California Juvenile Laws and Rules
Individuals who are arrested as juveniles enter into a justice system that many of them are unfamiliar with. Media has turned the American correctional system into a monolith explicitly crafted for adults. But in fact, juveniles face an entirely different set of concerns and approaches in their justice system. The disparate ideas and theories behind juvenile justice have helped turn it into a field inherently different from that of the adult justice field.
Juvenile justice theory
Juvenile justice operates on a significantly different level from the adult justice system. In the adult justice system, there is the idea that individuals are responsible for their own actions. They deserve a certain amount of punishment to go along with the idea of rehabilitation. But in the juvenile justice system, the idea is that individuals are not developed enough to take full responsibility for their actions. The adult justice system mostly revolves around the jail and prison systems. But laws for juveniles are more focused on treatment at home and punishment by parents and family members.
Family members share in the responsibility for enforcing many of these laws for juveniles. In the vast majority of instances, a combination of community service and parental supervision are the primary punishments that are enforced for a juvenile justice program. Only severe cases lead an individual to be incarcerated in juvenile detention or even the adult justice system. If an individual is sentenced to a term of juvenile detention, he or she will be released when they reach the age of majority.
Juvenile justice hearings
There are a number of different types of hearings associated with laws for juveniles. The first hearing is the detention hearing. In a detention hearing, there is a determination whether or not an individual needs to be held in juvenile detention pending their next hearing. This determination is made based on a juvenile’s criminal history and the likelihood that they will offend again in the future.

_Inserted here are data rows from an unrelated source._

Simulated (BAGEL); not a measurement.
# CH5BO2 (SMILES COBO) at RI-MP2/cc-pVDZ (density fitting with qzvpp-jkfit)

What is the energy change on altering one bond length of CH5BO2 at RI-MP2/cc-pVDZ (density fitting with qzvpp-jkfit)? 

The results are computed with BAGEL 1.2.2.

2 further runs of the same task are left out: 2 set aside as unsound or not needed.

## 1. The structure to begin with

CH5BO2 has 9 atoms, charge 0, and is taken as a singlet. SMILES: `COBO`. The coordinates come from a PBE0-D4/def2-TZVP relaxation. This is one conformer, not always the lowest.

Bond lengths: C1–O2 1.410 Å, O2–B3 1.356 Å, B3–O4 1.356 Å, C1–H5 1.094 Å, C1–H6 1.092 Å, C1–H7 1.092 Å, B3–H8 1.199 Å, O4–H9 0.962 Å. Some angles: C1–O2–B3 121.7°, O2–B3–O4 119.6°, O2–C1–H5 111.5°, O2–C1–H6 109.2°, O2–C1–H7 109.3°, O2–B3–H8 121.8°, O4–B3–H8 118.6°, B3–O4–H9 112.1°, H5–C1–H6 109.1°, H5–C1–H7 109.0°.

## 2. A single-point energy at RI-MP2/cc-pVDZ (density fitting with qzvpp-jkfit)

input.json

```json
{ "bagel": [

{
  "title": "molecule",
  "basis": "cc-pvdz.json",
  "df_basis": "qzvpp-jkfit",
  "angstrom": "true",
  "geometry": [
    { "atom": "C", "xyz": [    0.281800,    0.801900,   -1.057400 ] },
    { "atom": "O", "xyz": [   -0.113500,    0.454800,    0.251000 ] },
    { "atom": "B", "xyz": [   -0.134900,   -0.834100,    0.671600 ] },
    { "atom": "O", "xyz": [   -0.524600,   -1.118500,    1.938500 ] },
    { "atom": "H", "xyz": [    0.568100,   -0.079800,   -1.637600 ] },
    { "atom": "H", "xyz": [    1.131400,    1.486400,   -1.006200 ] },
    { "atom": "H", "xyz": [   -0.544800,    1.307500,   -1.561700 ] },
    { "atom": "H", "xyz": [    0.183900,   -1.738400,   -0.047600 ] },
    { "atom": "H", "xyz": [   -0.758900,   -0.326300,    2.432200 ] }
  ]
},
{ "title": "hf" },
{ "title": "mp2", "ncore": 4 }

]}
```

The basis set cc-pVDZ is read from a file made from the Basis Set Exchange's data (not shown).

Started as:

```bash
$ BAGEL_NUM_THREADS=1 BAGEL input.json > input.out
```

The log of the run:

The case ends with a disposition hearing. A disposition hearing is akin to a sentencing hearing in the adult system. Although they are similar to adult justice hearings, the disparate theory behind juvenile justice means that both the disposition hearing and the detention hearing result in vastly different outcomes. While a large number of individuals in the adult justice system are held in jail on bail after an arrest, the vast majority of individuals in the juvenile justice system are released.
What to do
Individuals who are arrested in the juvenile justice system need to discuss their issues with their family members and an attorney. In many cases, they will be treated leniently and fairly by their parents and the justice system. They may have to undergo counseling or perform a considerable amount of community service. In addition, the individual would also have their record expunged once they reached the age of majority. But juveniles who have committed crimes need to be careful not to re-offend. Habitual juvenile delinquents are the most likely to eventually face stricter punishments once they reach the age of majority.
The juvenile justice system may seem more lenient than other approaches to justice. There may be lenient sentences and a focus on rehabilitation over any form of severe punishment. But this leniency does not mean the juvenile justice system should not be taken seriously. Individuals can still be locked in detention centers and receive punishments from local authorities. Juveniles need to follow the guidelines of the juvenile justice system and work to reform their ways if they hope to avoid eventual problems with the adult justice system.